Overview of Your Employer's Obligations

Overview Of Your Employer's Obligations

The redundancy process is extremely tightly regulated. There are strict rules on how your employer should conduct the redundancy process at every stage. Violation of those rules can lead to legal action and compensation being awarded to the aggrieved employees.

Redundancy Selection and Consultation

If the redundancy involves more than 20 people, it is called a collective redundancy. Special conditions apply to collective redundancies. The employer must notify the government and must consult with employees or their representatives for specified lengths of time before the redundancies actually take place. These are 30 days if the redundancy affects between 20 and 99 workers in total and 90 days if the redundancy affects more than that.

Your employer is required to consult you about the upcoming redundancy. This means there should, at a minimum, be a private meeting in which the organisation’s managers speak to you individually. There may also be collective consultation.

If you are being made redundant, the employer is required to explain to you why the redundancy is occurring, and what the selection criteria were (if not all employees are being made redundant). These selection criteria must be objectively-based. That means they must be grounded in something concrete and measurable. It is not an acceptable practice for an employer to just pick out his least favourite employees for redundancy.

There should also be some form of appeal procedure for those who believe they have been wrongly selected for redundancy.

Alternatives to Redundancy

The employer is required to consider alternatives to redundancy, such as offering you comparable work elsewhere within the organisation, including within other affiliated companies if the company is part of a corporate group. When you accept an alternative job offer from your employer, you are entitled to a trial period of at least four weeks to help you decide if the new job is suitable. If you leave during this period, you are retain your rights to Statutory Redundancy Pay.
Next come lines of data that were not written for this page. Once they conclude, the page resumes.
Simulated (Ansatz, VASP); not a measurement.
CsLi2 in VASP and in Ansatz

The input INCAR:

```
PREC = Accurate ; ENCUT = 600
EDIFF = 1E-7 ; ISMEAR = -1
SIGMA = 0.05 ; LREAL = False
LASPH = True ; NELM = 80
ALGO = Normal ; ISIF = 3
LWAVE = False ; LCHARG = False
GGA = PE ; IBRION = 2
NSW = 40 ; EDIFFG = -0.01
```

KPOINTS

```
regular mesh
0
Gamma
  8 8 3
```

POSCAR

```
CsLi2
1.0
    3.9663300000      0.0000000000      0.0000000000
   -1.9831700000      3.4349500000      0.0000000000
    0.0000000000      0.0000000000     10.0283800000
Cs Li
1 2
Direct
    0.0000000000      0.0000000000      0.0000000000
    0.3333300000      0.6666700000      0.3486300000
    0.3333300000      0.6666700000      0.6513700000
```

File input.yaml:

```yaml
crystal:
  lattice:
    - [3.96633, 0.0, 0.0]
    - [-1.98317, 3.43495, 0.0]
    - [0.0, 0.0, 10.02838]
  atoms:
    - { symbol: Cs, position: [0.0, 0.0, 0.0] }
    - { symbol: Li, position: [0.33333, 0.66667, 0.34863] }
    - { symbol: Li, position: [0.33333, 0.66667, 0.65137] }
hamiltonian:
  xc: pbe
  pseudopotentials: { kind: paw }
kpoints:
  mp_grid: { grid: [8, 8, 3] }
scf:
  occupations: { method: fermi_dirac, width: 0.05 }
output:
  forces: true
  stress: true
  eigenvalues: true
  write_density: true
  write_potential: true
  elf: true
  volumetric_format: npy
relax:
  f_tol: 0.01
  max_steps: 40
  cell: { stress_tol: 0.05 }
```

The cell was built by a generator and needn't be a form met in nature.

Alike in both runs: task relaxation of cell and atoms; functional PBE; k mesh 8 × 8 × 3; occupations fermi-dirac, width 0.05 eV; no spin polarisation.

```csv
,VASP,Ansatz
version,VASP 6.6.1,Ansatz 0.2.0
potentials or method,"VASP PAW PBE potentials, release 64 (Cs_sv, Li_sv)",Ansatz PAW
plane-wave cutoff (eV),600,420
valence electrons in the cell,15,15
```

If you or your representatives suggest alternatives to redundancy yourselves, the employer is required to consider them.

Redundancy Payments

The employer is obligated to provide a lump sum payment to anyone with more than 2 years of continuous service. A minimum of how much this payment should be is prescribed by law and is based on the length of service, age and weekly pay of anyone affected by the redundancy. This minimum amount is called Statutory Redundancy Pay (SRP). It is possible that the employer, through the contract of employment, is obligated to provide more generous treatment than this. This is called non-statutory redundancy pay.

All employees being made redundant should be provided with a written statement explaining how much redundancy pay they are entitled to and how this was worked out.

Notice Period

The employer is required to provide a period of notice to all employees affected by the redundancy or pay in lieu of notice (PILON). This notice period should be one week for each year of continuous service with the company or organisation. If the employee has been with the organisation for more than one month but not yet a full year, he or she is still entitled to at least one week’s notice. This amount of notice is the statutory minimum. It is possible that your contract of employment provides for a longer notice period.

During the notice period, the employer is required to provide the employees who are due to be made redundant with “reasonable” time off at full pay to look for other work or to retrain.

If you leave to take a new job during the notice period, you may lose your right to Statutory Redundancy Pay.

Employer Obligations During Redundancy – Conclusion

The complexities of the law relating to redundancy can be confusing for all concerned. As violations of proper procedure can be punished with financial penalties, however, it is certainly worth researching the employer’s obligations in detail.